Robinson Crusoe could only dream of the luxuries found at Banubanu Beach Retreat in the Northern Territory’s East Arnhem Land.
On my 15-minute light aircraft flight from Gove Airport, I see masses of emerald and white rings of uninhabited islands looking like exquisite gems floating on the brilliant turquoise Arafura Sea waters. I instinctively know my destination will be unique.
There’s only one island retreat off the Northern Territory’s East Arnhem Land coast – Banubanu Eco-Beach Retreat. Sitting at the northernmost tip of tranquil Bremer Island (Dhambaliya in Yolgnu), it’s a diamond in one of Australia’s most unexplored regions.
After landing on the 600-metre airstrip, the island’s peacefulness and seclusion immediately wash over me, and I become one with the natural environment.
Owner Trevor Hosie dreamed of Banubanu after he first set eyes on Bremer Island in 1983 while working for the Aboriginal Areas Protection Authority surveying Sacred Sites within the NT that classified the island as a protected zone. Twenty years later, with his wife, Alice Springs Arrente woman Helen Martin, they approached the traditional land owners who remembered Trevor.
In 2005, their dream began as a humble fishing camp. In 2014, they secured a 25-year Land Use Agreement lease with the Northern Land Council. Since then, they’ve worked tirelessly to create their dream luxury eco-resort with little or no disruption to the surrounding environment.
Banu in Persian means lady and Trevor says early Macassan traders named the massive boulders at the point, Banubanu, a group of ladies.
Life languishes on Banubanu. I discard my shoes, embracing the resort’s freedom by letting the powdery sands massage my feet during the short walk to and from my suite to the pool deck, tropical bar and dining area overlooking Western Beach.
The outlook and daily kaleidoscope of colours seep into my soul, releasing the last of my worldly tensions while mingling with other guests and the owners during sundowners or savouring each freshly prepared, gourmet, all-inclusive meal.
Unlike other Northern Territory coastal waters, you can swim, snorkel and kayak this translucent saltwater bay and reef. I watch large clown fish being caressed by gently waving sea anemone as the soothing tropical waters relax me further.
Half or full-day fishing charters catering for novices like me and the experienced are also available. It’s thrilling to reel in any of the region’s rich aquatic life, including coral trout, Spanish mackerel, red emperor, trevally or queenfish. The resort chef then cooks your catch for dinner.
The defined walking trails reveal more pristine wilderness. Two lead to serene Northern and Eastern beaches, nesting home to three different sea turtles in the area.
A community of up to twenty local Yolgnu live on the island. By special pre-arrangement, they’ll explain their culture and early trading history with the Macassans and may even share a few secret spots and how to hunt for mud crabs as they did for me.

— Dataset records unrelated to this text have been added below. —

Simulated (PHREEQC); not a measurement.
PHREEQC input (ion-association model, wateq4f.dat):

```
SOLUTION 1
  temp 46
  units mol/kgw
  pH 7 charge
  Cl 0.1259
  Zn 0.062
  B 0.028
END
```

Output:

The waves gently lapping the pristine sand outside my beachside eco-glamping suite are my music during my stay.
‘Sea La Vie’ is one of the six permanent deluxe accommodation tents with fly-mesh windows on either side, a ceiling fan, bar fridge, tea and coffee facilities, ensuite and timber veranda. Each suite is spaced for privacy and surrounded by cooling casuarina trees, with a sliding glass door providing glorious uninterrupted coastal views.
Guests love Bremer Island’s remoteness, but it meant Banubanu had to be self-sufficient from the beginning. Like guests, all goods and building materials arrive by boat or plane. Today, there is internet and mobile phone coverage, ensuring you make family and friends envious during your relaxing, dream island getaway.
“We operate on 100 per cent solar power, and our water comes from the bore. It’s pure, ready-to-drink virgin water,” says Helen. “We recycle and use greywater in the herb gardens.”
On-site seasonal herbs and vegetables are blended with foraged island bush tucker, including green ants used in some seafood dishes, a green and ginger brûlée and teas. Fresh seafood features on the menus with all other foods sustainably obtained from Darwin and nearby Nhulunbuy.
The ‘Thank You’ products used during your piping hot water shower not only support your body’s wellness, but their purchase helps resolve global poverty.
While I was sad to depart this utopia, my four-day sojourn equalled two weeks of rejuvenation. The peaceful 45-minute boat ride back to Nhulubuy, landing at Gove Boat Club, provided me with time for reflection and outstanding views of the rich red ochre cliff coastline, bauxite mine and the soon-to-be-dismantled alumina refinery.
Daily commercial flights connect Gove to Cairns and Darwin. To enjoy more of what this unique environment offers, arrange additional mainland tours in and around Nhulunbuy before and after your Banubanu Beach Retreat stay.